Namsnanny Mon 11-Mar-19 21:22:23

Bridgeit..Thanks!!
The book is called Games People Play by Eric Berne psychiatrist.
Do you know any other books on the subject that might be helpful?
Regards.

Bridgeit Mon 11-Mar-19 21:05:45

Hope this helps a bit, there are lots of books available best to look for the simpler ones to begin with. The study books can be good for learning about differing methods of behaviours & treatments etc , its a fascinating study, best wishes

Bridgeit Mon 11-Mar-19 20:58:53

Psychology games is perhaps the wrong way to describe it.
As we grow up we all learn how to survive within our own unique family dynamics ie, blend in, be loved ,survive our place in the hierarchy etc , we also subconsciously adapt, react, reinact & or avoid certain behaviours.
No one can predict which way or how many ways we will use or avoid certain behaviours, that’s what makes us unique. Most of us if we are lucky ended up with what is termed ‘wobbly well ‘ personalities & qualities. But some backgrounds are so traumatic that a person will either replicate behaviours or suffer with mental & emotional health.

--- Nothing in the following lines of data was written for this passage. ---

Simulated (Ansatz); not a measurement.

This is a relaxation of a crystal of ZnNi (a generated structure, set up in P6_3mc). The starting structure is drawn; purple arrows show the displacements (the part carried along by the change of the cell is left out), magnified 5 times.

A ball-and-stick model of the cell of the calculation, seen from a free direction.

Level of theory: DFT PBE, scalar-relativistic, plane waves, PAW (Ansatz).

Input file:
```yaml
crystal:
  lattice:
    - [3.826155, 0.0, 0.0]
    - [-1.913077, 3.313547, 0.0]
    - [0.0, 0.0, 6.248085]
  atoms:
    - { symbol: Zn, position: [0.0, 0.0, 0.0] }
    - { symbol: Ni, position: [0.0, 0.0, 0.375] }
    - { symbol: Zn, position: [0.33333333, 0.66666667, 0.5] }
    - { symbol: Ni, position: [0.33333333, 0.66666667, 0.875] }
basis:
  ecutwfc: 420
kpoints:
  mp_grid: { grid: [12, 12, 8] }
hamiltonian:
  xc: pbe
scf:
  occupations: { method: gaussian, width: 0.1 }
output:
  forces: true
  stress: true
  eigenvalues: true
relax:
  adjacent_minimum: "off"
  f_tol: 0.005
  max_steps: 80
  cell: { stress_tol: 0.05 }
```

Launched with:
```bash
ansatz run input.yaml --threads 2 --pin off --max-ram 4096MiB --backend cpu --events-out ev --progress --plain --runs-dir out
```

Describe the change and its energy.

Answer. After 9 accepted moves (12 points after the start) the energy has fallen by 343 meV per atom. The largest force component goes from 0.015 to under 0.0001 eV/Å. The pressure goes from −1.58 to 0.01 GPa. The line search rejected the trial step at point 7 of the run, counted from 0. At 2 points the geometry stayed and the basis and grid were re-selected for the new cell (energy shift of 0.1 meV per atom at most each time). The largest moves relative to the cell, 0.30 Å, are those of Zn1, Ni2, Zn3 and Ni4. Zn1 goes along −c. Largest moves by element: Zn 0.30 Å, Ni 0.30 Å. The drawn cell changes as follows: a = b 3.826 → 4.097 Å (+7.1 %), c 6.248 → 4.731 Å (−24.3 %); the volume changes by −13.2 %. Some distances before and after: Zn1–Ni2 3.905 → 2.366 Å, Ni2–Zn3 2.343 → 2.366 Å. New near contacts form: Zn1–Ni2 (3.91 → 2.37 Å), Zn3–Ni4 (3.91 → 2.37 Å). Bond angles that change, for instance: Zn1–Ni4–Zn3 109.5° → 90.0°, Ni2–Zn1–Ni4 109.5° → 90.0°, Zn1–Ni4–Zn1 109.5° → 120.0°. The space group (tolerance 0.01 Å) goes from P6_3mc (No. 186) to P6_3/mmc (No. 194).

Namsnanny Mon 11-Mar-19 19:34:35

I'm reading a couple of books about the psychology of relationships.
One concentrates on the psychological games people play, and why.
The author is saying that we pass on these games to our children ad infinitum, and choose partners who play the same game but maybe a different role.
The reason for the games is to get some emotional gratification otherwise denied to us.
Apparently very few of us DONT play some games regularly, and its very hard to break the cycle.

My question is does anyone on GN have knowledge of this subject matter?
I could do with a bit more understanding as this book is quite wordy!!